V. E. Schwab – The Invisible Life of Addie LaRue

My relationship with V. E. Schwab’s books is complicated. I loved A Darker Shade of Magic, was incredibly disappointed in its sequel, and found the conclusion to that trilogy only okay. But then I heard what she had taken on in her latest novel, and people – especially ones who didn’t like Schwab’s writing – posted rave reviews about this book. So I got drawn in by the hype and tried it myself. With mixed results.

THE INVISIBLE LIFE OF ADDIE LARUE
by V. E. Schwab

Published: Tor, 2020
eBook: 448 pages
Audiobook: 17 hours 10 minutes
Standalone
My rating: 5/10

Opening line: A girl is running for her life.

France, 1714: in a moment of desperation, a young woman makes a Faustian bargain to live forever-and is cursed to be forgotten by everyone she meets.
Thus begins the extraordinary life of Addie LaRue, and a dazzling adventure that will play out across centuries and continents, across history and art, as a young woman learns how far she will go to leave her mark on the world.
But everything changes when, after nearly 300 years, Addie stumbles across a young man in a hidden bookstore, and he remembers her name.
In the vein of The Time Traveler’s Wife and Life After Life, The Invisible Life of Addie LaRue is New York Times bestselling author V. E. Schwab’s #1 New York Times Bestselling Author genre-defying tour de force.

I was determined to love this book when I started. A young French girl makes a deal with the devil for eternal life but the price she pays is that everyone immediately forgets her and she can’t leave a mark on the world. She can’t even say her name or write anything down. I mean, what a great idea, what a great sfnal riff on Faust, right? Well…
For a book that I went into wanting to love it, it is truly impressive how much of a let down it turned out to be. There were so many little things that bothered me and they added up to a big pile of dislikes.

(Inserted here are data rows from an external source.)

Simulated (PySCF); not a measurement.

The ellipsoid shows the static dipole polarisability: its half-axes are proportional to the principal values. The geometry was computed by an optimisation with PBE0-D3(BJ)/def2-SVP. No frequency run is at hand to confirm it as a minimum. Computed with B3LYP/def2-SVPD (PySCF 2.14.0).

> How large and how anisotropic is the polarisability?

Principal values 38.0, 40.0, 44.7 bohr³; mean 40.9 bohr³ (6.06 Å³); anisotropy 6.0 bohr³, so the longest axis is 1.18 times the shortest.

First and foremost, the plot was soooooo predictable. I mean, you could guess it after Addie and Henry’s first meeting. Maybe some minor things weren’t obvious from miles away, but all the big plot beats were easy to guess and that took a lot of suspense out of a story that could have been so exciting.
It takes half the novel to even catch up to what we’ve already been told by the synopsis. I’m not saying there weren’t any interesting moments to be found in the first half of the book but there’s nothing truly surprising or innovative. Addie makes a deal with the devil (or a devil), lives forever, is forgotten by everyone and eventually meets one person, one guy, who does remember her. That’s literally what the back of the book says and it takes up half of its pages!

The switches between past and present make the story easy enough to read and I never quite felt bored but I was also never truly hooked. After all, I already knew certain things from the synopsis and reading about them in slightly more detail wasn’t exactly riveting. I did like seeing Addie’s beginnings as a cursed human. Figuring out what exactly her curse means and learning how to live a life – no matter how long – when nobody remembers her, presented quite the challenge. There are so many little things I didn’t consider like renting a place to live, or later opening a bank account, working a job… none of that is possible for Addie because as soon as she’s out of sight people don’t remember who she is. And she couldn’t even sign her name if someone did remember her. It’s a really cool concept and Schwab showed us glimpses of Addie’s trouble finding her way but I was constantly hoping for more depth, more insight into what this does to a person’s mind. Being this non-entity in the eyes of everyone else, never having a place you can call home, not having any friends or relationships that last longer than a few hours… That shit does something to you. But sadly, all we get is telling, not showing, of these troubles and Addie doesn’t really change because of this.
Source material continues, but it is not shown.